5 Reasons Working From Home Can Be Bad For Your Mental Health
Is working from home the epitome of luxury or a potentially nightmarish mindfield? Sorry, minefield?
by Jack Valentine
Well, at least you put some pants on. That’s a start.
So, you want to work from home. I know, I get it; the unbelievable luxury of staying in your pyjamas all day without even having flu; being able to snark on Twitter without fear of official repercussion, the possibility of having a long one man joy splurgle in your lunchbreak. But take a leaf out of the Pessimist’s Handbook: If it sounds too good to be true, it probably is. An imaginary Utopia of slobbing about in baggy sweatpants with curry stains on them has its dark side. Here, then, are a few reasons I have gone completely tonto after two years of working from home.

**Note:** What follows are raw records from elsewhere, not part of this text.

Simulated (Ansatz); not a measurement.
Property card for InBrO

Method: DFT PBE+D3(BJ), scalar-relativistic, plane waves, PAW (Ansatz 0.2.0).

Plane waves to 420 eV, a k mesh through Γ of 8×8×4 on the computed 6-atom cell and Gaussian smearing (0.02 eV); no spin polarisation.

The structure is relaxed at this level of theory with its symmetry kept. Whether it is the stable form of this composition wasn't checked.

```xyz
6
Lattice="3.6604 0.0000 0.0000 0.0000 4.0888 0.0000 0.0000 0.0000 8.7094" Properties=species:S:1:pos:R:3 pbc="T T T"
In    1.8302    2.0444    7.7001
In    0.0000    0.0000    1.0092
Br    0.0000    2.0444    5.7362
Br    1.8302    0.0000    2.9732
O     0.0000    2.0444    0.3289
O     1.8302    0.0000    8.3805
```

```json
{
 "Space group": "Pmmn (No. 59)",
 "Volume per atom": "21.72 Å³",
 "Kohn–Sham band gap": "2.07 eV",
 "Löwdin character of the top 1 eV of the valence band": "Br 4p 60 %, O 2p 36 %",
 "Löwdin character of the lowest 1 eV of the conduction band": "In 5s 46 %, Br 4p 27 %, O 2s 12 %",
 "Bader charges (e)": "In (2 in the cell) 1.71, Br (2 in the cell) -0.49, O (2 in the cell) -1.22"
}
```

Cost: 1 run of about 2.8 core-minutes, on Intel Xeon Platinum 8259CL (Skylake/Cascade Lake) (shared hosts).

If working from home was more like this, everything would be okay.
It is very easy to turn into a complete recluse; most people go back to their homes at the end of the day, but you’ve been in your house all day, so where to? You could go to a bar – on your own usually because all of your friends want to chill out at home after work – or maybe for a walk or something; but soon you’ll have to return to the office for dinner and bed. Extended periods of this kind of solitude can make for a bucketful of crazy later on, when you’ve forgotten how to interact with people altogether and develop the kind of eccentricities that lead to greeting the postman without any clothes.
If you work from home, unless you’re a painter or something, you’re going to be using a computer; and computers, as we all know, are time-sucking devices designed by the Devil’s imps to lure you away from what you should be doing. Hence, that important press release turns into 2 hours on Facebook commenting on other people’s Instagram pictures of their lunch. Excel chart? That looks complicated, better go scroll through PostSecret again. Timesheet? I’ll fill that in later but right now someone is WRONG ON THE INTERNET and I need to get involved in a comment nest of mini flame wars on a blog RIGHT NOW.
A Growing Sense of Futility
Every morning you wake up with the same ideal; a go-getting, focused digital wunderkind, a satellite office in slick and efficient orbit around the Hub. By two in the afternoon you are mooching aimlessly around the kitchen humming along to BBC Radio 6 Music, picking up crumbs of cheese from the counter with your fingertips and eating them. Every. Time.
Burgeoning Alcoholic Loner Status
When you still need to take the edge off but you don’t have any colleagues to drink with.
Sooner or later the daily ritual of sleeping in too late, blearily opening the laptop and gazing at the same silent, familiar walls becomes intolerable and can lead to an intense downward spiral full of questions like ‘What’s the point? Really, when you get down to it?’ And, ‘I wonder if you can die from being alone.’
Humans are not designed to live in isolated cubes, their only stimulus a digital screen into the rest of the world. We are hive creatures at heart, dependent on interaction with other humans. Hearing someone’s voice and seeing their facial expressions are not things than can be mimicked or replaced. Without them, well, see point one. There’s a reason the Bates Motel was a solo enterprise, you know?
Yes, you can go out and work in cafes, but the resulting Expresso consumption usually means you need to be peeled off the ceiling mid-afternoon and really, the whirl of people in and out only puts a sticking plaster over the fact that ‘Americano, please… Thank you’ are still the only words you will probably say to anyone all day.
I have worked in kitchens, offices, bars, shops and, on one memorable occasion, as the world’s most inappropriate Sunday School teacher. All have been difficult and boring at times like any other job, but after experiencing the contrast I can say there is simply no substitute for getting out of the house for the day, whatever your personal feelings when the alarm goes off; even if your co-workers infuriate you, even if your boss is a homicidal Klingon, especially if your boss is a homicidal Klingon, because the board meetings could get pretty lively. Unless you are fortunate enough to do something you love so much that you couldn’t care less where you do it, take the sanity route and find a hive to buzz in.